U.S. Securities and Exchange Commission

100 F Street, N.E.

Washington, D.C. 20549

Division of Corporation Finance

Office of Manufacturing

Attention: Patrick Fullem and Erin Purnell

 

  Re:

Terran Orbital Corporation

    

Registration Statement on Form S-1

    

Filed April 22, 2022

    

File No. 333-264447

Dear Mr. Fullem and Ms. Purnell:

On behalf of Terran Orbital Corporation (the “Company”), reference is made to the comments of the staff of the Division of Corporation Finance (the “Staff”) of the U.S. Securities and Exchange Commission (the “Commission”) set forth in your letter dated May 18, 2022 (the “Comment Letter”), with respect to the above referenced Registration Statement on Form S-1 (the “Registration Statement”). In response to the Comment Letter, the Company is filing today Amendment No. 1 (the “Amendment”) to the Registration Statement through EDGAR. In addition to the responses to the Comment Letter, the Amendment was updated to include the Company’s unaudited and pro forma financial information for the three month period ended March 31, 2022. The Amendment has been marked to show changes from the Registration Statement.
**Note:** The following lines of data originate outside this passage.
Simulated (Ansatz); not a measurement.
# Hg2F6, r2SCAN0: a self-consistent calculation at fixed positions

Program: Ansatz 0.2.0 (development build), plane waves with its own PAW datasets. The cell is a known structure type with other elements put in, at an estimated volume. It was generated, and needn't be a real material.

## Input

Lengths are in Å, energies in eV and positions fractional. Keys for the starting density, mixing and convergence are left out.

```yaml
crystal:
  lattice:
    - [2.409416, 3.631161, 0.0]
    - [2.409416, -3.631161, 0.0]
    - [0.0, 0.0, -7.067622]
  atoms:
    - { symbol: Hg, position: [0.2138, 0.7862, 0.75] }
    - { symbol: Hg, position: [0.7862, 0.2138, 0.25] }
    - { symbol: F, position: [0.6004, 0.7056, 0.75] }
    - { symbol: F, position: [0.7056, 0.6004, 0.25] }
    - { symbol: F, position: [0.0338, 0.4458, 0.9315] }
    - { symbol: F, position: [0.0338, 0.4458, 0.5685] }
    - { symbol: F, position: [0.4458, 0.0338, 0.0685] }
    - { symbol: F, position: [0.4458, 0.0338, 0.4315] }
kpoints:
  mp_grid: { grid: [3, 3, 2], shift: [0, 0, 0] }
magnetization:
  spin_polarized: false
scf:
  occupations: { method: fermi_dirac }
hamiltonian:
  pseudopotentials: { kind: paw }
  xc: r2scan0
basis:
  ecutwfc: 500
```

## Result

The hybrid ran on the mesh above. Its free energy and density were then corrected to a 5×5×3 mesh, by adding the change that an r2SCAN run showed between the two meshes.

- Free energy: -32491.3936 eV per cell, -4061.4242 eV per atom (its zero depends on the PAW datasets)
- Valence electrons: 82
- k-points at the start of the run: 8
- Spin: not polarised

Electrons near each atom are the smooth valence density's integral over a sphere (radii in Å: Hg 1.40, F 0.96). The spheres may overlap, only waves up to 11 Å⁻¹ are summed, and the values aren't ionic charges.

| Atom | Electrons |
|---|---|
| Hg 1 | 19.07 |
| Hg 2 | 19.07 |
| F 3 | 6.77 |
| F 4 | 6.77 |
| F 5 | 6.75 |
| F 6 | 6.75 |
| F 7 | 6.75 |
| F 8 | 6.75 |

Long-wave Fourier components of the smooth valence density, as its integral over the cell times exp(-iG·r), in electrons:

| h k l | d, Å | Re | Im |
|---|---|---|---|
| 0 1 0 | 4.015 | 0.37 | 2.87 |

For your convenience, we have set forth below the Staff’s comments as set forth in the Comment Letter in bold, followed by the Company’s responses thereto (including page number references to the Amendment). The Company has reviewed this letter and authorized us to make the representations on their behalf.

Unless otherwise indicated, capitalized terms used herein have the meanings assigned to them in the Amendment.

Registration Statement on Form S-1 Filed April 22, 2022

General

 

  1.

Revise your prospectus to disclose the price that each selling securityholder paid for the shares and/or warrants being registered for resale. Highlight any differences in the current trading price, the prices that the Sponsor, private placement investors, PIPE investors, and other selling securityholders acquired their shares and warrants, and the price that the public securityholders acquired their shares and warrants. Disclose that while the Sponsor, private placement investors, PIPE investors, and other selling securityholders may experience a positive rate of return based on the current trading price, the public securityholders may not experience a similar rate of return on the securities they purchased due to differences in the purchase prices and the current trading price. Please also disclose the potential profit the selling securityholders will earn based on the current trading price. Lastly, please include appropriate risk factor disclosure.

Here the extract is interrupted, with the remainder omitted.